Learn more about how restoration works in our TIME FOR THE GRIZZLY? film by renowned ecologist, bear conservationist and TV host Chris Morgan.
And for added perspective, grizzly bears still only occupy roughly two to three percent of their former range in the lower 48 states—nearly all of those animals in the Greater Rocky Mountains including a handful in the Selkirks of northeast Washington, the exception being the possibly two or three bears remaining in the transboundary North Cascades. Restoring the Great Bear to the North Cascades would increase their occupied habitat to about five percent of the grizzly’s former range in the Lower 48.
The bar for grizzly bear recovery under the Endangered Species Act is low—viable bear populations in six federally-designated Grizzly Bear Recovery Zones, including the North Cascades—owing to a lack of large contiguous, wild habitats elsewhere, as well as human tolerance for the animal.
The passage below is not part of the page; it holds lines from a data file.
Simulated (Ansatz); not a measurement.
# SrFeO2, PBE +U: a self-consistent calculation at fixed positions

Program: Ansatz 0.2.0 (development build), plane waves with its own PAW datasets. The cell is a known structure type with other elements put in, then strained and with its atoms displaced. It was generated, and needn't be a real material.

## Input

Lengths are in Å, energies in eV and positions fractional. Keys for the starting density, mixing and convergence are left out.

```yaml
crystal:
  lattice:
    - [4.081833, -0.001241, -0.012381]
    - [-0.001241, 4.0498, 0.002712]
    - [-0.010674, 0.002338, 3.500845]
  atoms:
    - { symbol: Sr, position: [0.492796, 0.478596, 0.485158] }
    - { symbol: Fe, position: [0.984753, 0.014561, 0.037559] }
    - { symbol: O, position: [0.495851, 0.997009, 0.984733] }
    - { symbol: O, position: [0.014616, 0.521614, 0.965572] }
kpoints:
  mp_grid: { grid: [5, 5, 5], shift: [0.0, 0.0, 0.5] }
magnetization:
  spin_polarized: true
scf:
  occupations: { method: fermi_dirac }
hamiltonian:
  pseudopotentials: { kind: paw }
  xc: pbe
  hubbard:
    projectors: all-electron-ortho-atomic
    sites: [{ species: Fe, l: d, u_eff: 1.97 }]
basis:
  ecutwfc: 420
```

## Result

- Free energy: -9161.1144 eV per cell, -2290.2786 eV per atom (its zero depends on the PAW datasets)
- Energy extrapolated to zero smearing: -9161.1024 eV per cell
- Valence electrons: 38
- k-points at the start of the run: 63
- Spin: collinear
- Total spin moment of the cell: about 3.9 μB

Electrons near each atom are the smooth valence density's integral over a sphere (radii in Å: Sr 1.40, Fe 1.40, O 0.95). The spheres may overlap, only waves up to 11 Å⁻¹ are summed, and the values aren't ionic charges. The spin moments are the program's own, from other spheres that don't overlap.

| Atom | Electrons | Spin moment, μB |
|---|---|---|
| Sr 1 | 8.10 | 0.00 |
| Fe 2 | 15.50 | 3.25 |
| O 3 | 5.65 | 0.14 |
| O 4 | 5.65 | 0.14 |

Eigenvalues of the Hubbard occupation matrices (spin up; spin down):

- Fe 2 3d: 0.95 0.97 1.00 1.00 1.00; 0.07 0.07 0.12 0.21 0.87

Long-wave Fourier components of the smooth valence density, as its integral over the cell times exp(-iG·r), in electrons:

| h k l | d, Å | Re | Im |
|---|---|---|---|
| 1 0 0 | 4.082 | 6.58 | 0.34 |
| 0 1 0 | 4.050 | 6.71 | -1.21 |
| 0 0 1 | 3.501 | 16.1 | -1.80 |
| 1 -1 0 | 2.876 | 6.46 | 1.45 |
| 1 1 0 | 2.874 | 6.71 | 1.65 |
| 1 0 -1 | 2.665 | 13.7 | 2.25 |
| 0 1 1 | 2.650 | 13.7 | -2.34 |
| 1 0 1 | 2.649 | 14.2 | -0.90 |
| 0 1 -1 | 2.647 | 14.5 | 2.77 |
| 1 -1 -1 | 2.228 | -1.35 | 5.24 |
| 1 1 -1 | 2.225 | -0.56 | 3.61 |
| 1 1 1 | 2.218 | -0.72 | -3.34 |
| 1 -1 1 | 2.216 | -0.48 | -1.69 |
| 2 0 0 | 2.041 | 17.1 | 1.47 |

It’s extremely troubling that we can’t even meet this low bar, owing to a small but very vocal opposition to large carnivores in general, and from ideological purists whose assumption is that we will have a reversal of human activities in our region and hundreds of years to recover grizzlies in the NCE.
We can all agree on how magnificent of an animal grizzly bears are. As an icon of the wild, restoring these bears to their natural habitat in the North Cascades, one of the wildest blocks of land left in the Lower 48, is the right thing to do. We must put our ideologies aside and do what science shows is the only way to give this population a chance at recovery.